The preset pulls the midtones darker, so the photo keeps its weight. Blacks are deep and full, not crushed. Highlights are preserved, but softer than in a cool or neutral edit. Contrast is present but carefully tuned: there is structure in the shadow areas without detail disappearing. The colour lives entirely in the tone, nothing is layered on top. That makes the result quieter and more convincing.
Tea Bath works well for portrait and street photography where you want a timeless or nostalgic feel. Think of photos in soft or diffused light, interior scenes, markets and city streets with a lot of texture, or portraits where skin can feel warm and earthy. Landscapes with large shadow areas or organic shapes also suit this treatment well. Photos with very hard, cool shadows or a lot of blue in the light will need more adjustment before the preset performs at its best.
You reach for Tea Bath when you want a photo that recalls analogue photography, without turning your whole workflow upside down. The preset suits images where the content comes first and colour plays a role in atmosphere rather than attention. It also works as a starting point for your own sepia style: adjust the hue in the HSL panel, or work the tone curves to set the depth exactly where you want it.

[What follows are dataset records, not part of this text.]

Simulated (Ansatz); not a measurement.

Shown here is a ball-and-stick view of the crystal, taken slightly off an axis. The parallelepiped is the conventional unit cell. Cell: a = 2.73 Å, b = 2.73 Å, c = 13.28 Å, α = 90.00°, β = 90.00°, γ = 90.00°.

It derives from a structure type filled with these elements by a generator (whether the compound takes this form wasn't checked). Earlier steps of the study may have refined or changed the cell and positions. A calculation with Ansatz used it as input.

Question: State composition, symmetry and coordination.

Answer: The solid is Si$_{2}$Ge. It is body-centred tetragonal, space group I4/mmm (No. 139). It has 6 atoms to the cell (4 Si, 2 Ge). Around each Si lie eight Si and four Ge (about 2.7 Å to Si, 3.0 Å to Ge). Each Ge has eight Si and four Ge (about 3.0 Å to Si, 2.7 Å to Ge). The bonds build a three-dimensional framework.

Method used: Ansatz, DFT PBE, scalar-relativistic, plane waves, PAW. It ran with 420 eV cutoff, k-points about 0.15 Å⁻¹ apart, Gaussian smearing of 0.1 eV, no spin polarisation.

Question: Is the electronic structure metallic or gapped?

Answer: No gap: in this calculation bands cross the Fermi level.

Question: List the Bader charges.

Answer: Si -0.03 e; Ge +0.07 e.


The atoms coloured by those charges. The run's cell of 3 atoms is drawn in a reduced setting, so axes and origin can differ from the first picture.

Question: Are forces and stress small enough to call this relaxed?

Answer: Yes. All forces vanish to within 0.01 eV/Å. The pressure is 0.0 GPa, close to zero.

One practical tip: start with the exposure a little higher than you normally would. Tea Bath is dark by nature, and a slightly underexposed original can quickly feel too heavy in this edit. Raise the exposure by a third to half a stop before applying the preset, then correct from there by eye. That way you keep room in the shadows without losing the warm, full quality of the look.
Installation
Lightroom Classic & CC (desktop)
Unzip the downloaded file on your computer. Open Lightroom Classic and go to the Develop module. Right-click the Presets panel, choose 'Import Presets', and select the .xmp file. The preset appears in your list immediately and can be applied to any photo straight away.
Lightroom Mobile
Lightroom Mobile syncs presets via the cloud. Import the .xmp file into Lightroom CC on your desktop first. Once cloud sync completes, the preset is automatically available on your phone or tablet. An Adobe CC subscription is required for this sync feature.
Capture One
Unzip the file. Open Capture One and navigate to the Styles panel. Click the arrow next to 'Styles' and choose 'Import Style'. Select the .costyle file. The style is available in your library immediately. Works with Capture One version 21 and later.
DaVinci Resolve / Premiere Pro (3D LUT)
Copy the .cube file to your application's LUT folder. In DaVinci Resolve via Project Settings → Color Management → LUT folders. In Premiere Pro via the Lumetri Color panel → Creative tab → Look → Browse. The LUT works on both LOG and standard exposed video footage.